Freedom of religion, and freedom from religion (letter)
In his July 24, 2015 letter to the editor, Chuck Abrams states his dissatisfaction with the U.S. Supreme Court’s ruling in favor of same-sex marriage. He implies that upholding the civil rights of homosexuals is somehow violating his religious rights.
I say that this is nonsense, and that his feelings come from a misunderstanding of what religious rights actually are.
Religious rights include the right for individuals to choose which religion, if any, they wish to believe and/or practice, as well as the right to not be treated differently by the government based their choice. What religious rights DO NOT do is give members of any particular religion the right to force other people to live according to the teachings of that religion.
Mr. Abrams’ idea that certain individuals should not be allowed equal rights because it is not in line with his religion is absolutely absurd. Unfortunately, he is not the only one to misconstrue religious rights in this manner: Millions of conservatives in this country cling to the same notion, and they use it to justify discrimination against various groups of people.

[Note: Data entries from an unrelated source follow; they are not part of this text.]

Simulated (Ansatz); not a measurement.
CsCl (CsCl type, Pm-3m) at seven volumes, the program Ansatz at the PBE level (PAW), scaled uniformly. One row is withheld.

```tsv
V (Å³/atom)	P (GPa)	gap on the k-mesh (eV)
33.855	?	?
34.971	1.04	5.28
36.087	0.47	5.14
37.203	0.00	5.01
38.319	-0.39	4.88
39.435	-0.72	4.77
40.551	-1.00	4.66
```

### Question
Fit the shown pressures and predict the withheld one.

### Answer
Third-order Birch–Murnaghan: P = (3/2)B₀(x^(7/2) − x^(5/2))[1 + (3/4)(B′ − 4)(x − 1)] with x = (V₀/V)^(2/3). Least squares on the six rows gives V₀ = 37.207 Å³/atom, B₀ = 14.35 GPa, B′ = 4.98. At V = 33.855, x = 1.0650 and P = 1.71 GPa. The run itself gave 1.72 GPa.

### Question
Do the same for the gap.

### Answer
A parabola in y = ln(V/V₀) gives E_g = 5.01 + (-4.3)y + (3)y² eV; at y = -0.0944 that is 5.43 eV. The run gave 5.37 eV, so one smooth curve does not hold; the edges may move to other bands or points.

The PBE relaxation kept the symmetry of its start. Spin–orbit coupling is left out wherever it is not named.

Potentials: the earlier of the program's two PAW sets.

People who tend to make this misinterpretation of religious rights often believe that everyone else should share the same ideas. For example, Mr. Abrams inaccurately postulates that most Americans take issue with the Supreme Court’s expansion of marriage to include homosexual couples. However, a 2015 poll by Pew Research reveals just the opposite, with 57% of Americans in support of gay marriage.
I will not argue that the Bible condemns homosexuality. However, I will say that not everyone believes the Bible, and, because of religious rights, they don’t have to. Christians may represent a majority religious group in this country, but that DOES NOT give them the right to impose their chosen religion on everyone else.